PostPosted: 2011.04.18(Mon)13:45    Post subject: Reply with quote

Well it depends on what you want to spend.
This a good price for T5
http://www.fosterandsmithaquatics.com/product/prod_display.cfm?c=3578+3733+16770&pcatid=16770
Look at the 48" freshwater one, this would definitely be a good lighting system. The trick with T5 is to not run it too long if you don't want to add CO2.
I would put them on a timer for 8 hours a day and then slowly increase until you see algae problems to find the correct timing. It will probably be between 8-10 hours a day.
You will also need to dose with a carbon source such as Flourish Excel and I would add a small amount of liquid fertilizer once the algae is under control such as seachem flourish. If you get a small syringe you can directly apply the excel to algae trouble spots. Just turn off your filter to stop any water flow and squirt 5ml (one recommended dose) of the excel on wherever you have algae, wait a half hour and turn your filter back on. This is good for your plants bad for algae. I have had much success with this method.
Manually remove as much algae as you can. For the algae growing on your plants that have large leaves such as the anubius, just take you thumb and index finger and gently rub the leaf to manually remove some of the algae. This will help it with absorbing available light. Any rock or wood that are covered in algae, remove from tank and add to a solution of hydrogen peroxide and water for several days. Rinse and scrub, repeat process once more then return to tank. This will kill algae on those surfaces and not be harmful to fish. You can also soak in a mild bleach solution for faster results, just be sure to rinse very well and soak in a declorinator as this is harmful to fish.
The extra light and excel will make the biggest impact. You could also look into DIY CO2 as it is very cheap and there are many instructions here on this forum.
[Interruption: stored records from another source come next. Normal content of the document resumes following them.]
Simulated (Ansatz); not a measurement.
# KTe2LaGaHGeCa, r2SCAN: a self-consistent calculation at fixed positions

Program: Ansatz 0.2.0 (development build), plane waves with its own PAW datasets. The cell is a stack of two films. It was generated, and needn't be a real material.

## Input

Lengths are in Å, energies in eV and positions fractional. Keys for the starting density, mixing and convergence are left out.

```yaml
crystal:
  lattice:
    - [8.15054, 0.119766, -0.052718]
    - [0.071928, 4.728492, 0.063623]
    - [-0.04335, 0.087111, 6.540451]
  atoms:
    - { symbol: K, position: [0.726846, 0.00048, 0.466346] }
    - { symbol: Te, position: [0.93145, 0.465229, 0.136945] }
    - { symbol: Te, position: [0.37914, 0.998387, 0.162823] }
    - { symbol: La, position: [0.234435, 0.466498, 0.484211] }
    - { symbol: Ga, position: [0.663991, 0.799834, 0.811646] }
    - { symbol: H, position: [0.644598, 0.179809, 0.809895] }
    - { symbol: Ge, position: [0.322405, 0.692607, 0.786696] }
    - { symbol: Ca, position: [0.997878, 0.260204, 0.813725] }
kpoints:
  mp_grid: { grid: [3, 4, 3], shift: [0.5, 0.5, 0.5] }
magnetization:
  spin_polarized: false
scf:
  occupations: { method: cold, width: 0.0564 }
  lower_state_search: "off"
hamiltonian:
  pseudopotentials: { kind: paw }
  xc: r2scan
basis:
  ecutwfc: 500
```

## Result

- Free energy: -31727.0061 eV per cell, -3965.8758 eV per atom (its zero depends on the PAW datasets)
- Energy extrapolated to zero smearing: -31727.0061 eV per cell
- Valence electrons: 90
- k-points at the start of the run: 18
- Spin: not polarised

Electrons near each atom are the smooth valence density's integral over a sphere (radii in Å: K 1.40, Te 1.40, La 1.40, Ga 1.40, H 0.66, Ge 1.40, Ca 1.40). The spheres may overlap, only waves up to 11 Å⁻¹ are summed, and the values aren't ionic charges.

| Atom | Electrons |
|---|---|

I have a 55 gallon planted tank and these methods have worked for me successfully for several years. Your plants should begin to significantly improve and spread.
One more thing, make sure you are doing weekly water changes to keep your nitrate levels low (this is food for algae). Your plants will also need nitrates but if there is more in your tank than your plants can absorb (very likely in your case) algae will thrive.

Do you know your nitrate levels? Have you tested your water?